Milli-selling rapgoblin Lil Wayne probably didn’t worry too much about borrowing the Rolling Stones’ “Play with Fire” for the hook of his track “Playing with Fire.” Hell, it wasn’t even a sample. He hired R&B sublegend Betty Wright to sing it, shuffled some words around, changed the tune a bit, and called it fair. In the grand scheme of hip-hop infringement, it seems like a mere trifle.
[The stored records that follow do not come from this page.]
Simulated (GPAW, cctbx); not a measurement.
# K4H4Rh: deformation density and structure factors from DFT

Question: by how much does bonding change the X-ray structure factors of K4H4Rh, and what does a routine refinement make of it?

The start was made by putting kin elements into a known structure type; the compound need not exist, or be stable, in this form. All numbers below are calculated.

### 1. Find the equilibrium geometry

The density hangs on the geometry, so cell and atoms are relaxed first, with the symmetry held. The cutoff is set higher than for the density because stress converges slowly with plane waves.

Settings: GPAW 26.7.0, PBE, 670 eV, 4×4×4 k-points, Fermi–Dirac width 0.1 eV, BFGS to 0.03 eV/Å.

But no! A suit has been filed against Mr. W.F. Baby and Universal Records seeking undisclosed damages in return for their reckless theft. Aside from the copyright issue, Wayne had the indecency to use ripped-off Stones lyrics alongside “explicit, sexist, and offensive” language, something of which the Stones would surely never approve. But wait! Before you accuse the Stones of being huge fucking hypocrites, consider this: the senior rockers lost the publishing rights to their entire pre-1970 catalogue decades ago, and they most likely have nothing to do with this lawsuit. (In fact, they just signed a huge contract with Universal.) A far more malevolent force is at work.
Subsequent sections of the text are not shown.